The other day I was listening to the latest Shop Talk Show podcast while out for my morning run. They had Jen Simmons on the show, talking about (among other things) the standards process. It’s a great conversation, as you would expect—Jen’s super smart and has been doing great, meaningful work for a long time.

Among the things that she discussed is the care that has to go into new browser features because once shipped, it’s there for good. Most of us don’t have to worry about things to that same level because:

…you can always delete all your code later. You can always say, ‘Oh, this thing I shipped quickly for my project, that was a bad idea. Let’s obliterate it and re-do it better later.’ But with the web, there’s two things. One, we don’t get to change it and ship it again later, almost ever. If we hurry up and we ship subgrid, and subgrid is crappy, there’s no, like, fixing it. We’re stuck with it.

This permanence to the web has always been one of the web’s characteristics that astounds me the most. It’s why you can load up sites today on a Newton, and they’ll just work. That’s in such sharp contrast to, well, everything I can think of. Devices aren’t built like that. Products in general, digital or otherwise, are rarely built like that. Native platforms aren’t built like that. That commitment to not breaking what has been created is simply incredible.

Jen’s other point, too, is an important one to remember:

…And the other thing is that we’re not solving for one website. We’re not solving for, or, or or for…whatever. We’re solving for the entire web and every use case ever all at the same time.
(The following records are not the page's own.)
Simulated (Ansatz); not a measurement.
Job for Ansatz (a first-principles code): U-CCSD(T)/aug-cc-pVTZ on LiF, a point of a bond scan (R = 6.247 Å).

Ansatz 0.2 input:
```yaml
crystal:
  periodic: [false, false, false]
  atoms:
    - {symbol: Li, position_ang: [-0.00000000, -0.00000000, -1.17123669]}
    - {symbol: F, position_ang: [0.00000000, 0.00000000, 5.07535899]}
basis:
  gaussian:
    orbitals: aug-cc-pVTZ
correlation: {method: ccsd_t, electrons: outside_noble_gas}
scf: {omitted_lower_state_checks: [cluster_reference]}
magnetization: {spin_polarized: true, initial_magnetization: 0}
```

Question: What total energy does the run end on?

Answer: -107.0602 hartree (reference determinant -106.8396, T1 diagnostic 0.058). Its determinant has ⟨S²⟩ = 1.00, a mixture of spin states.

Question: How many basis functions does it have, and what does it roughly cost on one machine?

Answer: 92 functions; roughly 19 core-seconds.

She gives an example, later on, discussing how even something seemingly simple, underlines, becomes so much more intense when you need to solve for everyone:

Well, what about these languages that are typeset vertically? What is the typography in Japan? What’s needed for this kind of script that is completely different than the Latin alphabet? And there’s a long conversation about that and then, ‘Wow, we’re shipping something that actually works for all the languages and all the scripts around the world.’ Or it almost does and there’s a few pieces missing but we’re dedicated to going ahead and finishing those pieces as soon as we can.

There’s a lot of thought and consideration that goes into deciding what makes its way into this incredible platform and what doesn’t.

Another person I have a ton of respect for and who has been doing incredibly important work for a long time is Alex Russell. In particular, he’s put an absurd amount of time and energy into advocating for being careful about the overreliance on JavaScript that is leading to much of the web’s current performance issues.

I thought about Jen’s comments when I saw one person stating that Alex was trying to “sell you on fairy tales of Use the Platform”.

I don’t want to single that person out because I’m not here to encourage a pile-on, but also because they’re hardly the first person to express that general sentiment. But, that statement about the “fairy tale of Use the Platform” has really stuck with me, because it feels…wrong.

So much care and planning has gone into creating the web platform, to ensure that even as new features are added, they’re added in a way that doesn’t break the web for anyone using an older device or browser. Can you say the same for any framework out there? I don’t mean that to be perceived as throwing shade (as the kids say). Building the actual web platform requires a deeper level of commitment to these sorts of things out of necessity.

And as some frameworks are, just now, considering how they scale and grow to different geographies with different constraints and languages, the web platform has been building with that in mind for years. The standards process feels so difficult to many of us because of the incredible amount of minutiae that becomes critical. That security issue that might maybe be a problem? Maybe you feel comfortable taking that risk but when you’re creating something that everyone, everywhere is going to use, it becomes a valid reason for not shipping.

People talk a lot about the web being accessible or performant by default, and while it’s not perfect, it’s also not that far from being true. Creating the platform means you have to prioritize these things.

If you care at all about reaching people outside of the little bubbles we all live in, using the platform can’t be a fairy tale: it has to be the foundation for everything that we build.

That doesn’t mean that foundation is enough, or always right.

Are there limitations? Absolutely! There’s a reason why we still have a standards body, 26 years or so after HTML was first specified: because the work isn’t done and never (knock on wood) will be. (It’s also why I find it very encouraging that folks like Nicole Sullivan are hard at work to identifying some of the things we need frameworks for that should probably be in the browser instead.)

The web thrives on a healthy tension between stability and the chaos of experimentation. It’s perfectly fine, and necessary at times, to use tools to augment issues and limitations we may have on the web. I have no problem with that at all.

But it’s important that we do so very carefully because there are definite trade-offs.

To create the standards that make it into the platform, careful care is given to each and every feature to minimize the security risks. Every new feature has to be carefully considered from an accessibility perspective to make sure that not only does it not cause harm, but that assistive technology has all the information it needs to be able to provide people with a usable experience. Performance has to be top of mind for each new standard, to ensure that shipping it won’t cause undo bloat or other performance issues.

And each of these things must not be considered simply in one single context, but for all sites and across geographies, languages, devices, and browsing clients.

Can you say, with confidence, that the same level of care is given in the tools and frameworks we use or build?

Use the platform until you can’t, then augment what’s missing. And when you augment, do so with care because the responsibility of ensuring the security, accessibility, and performance that the platform tries to give you by default now falls entirely on you.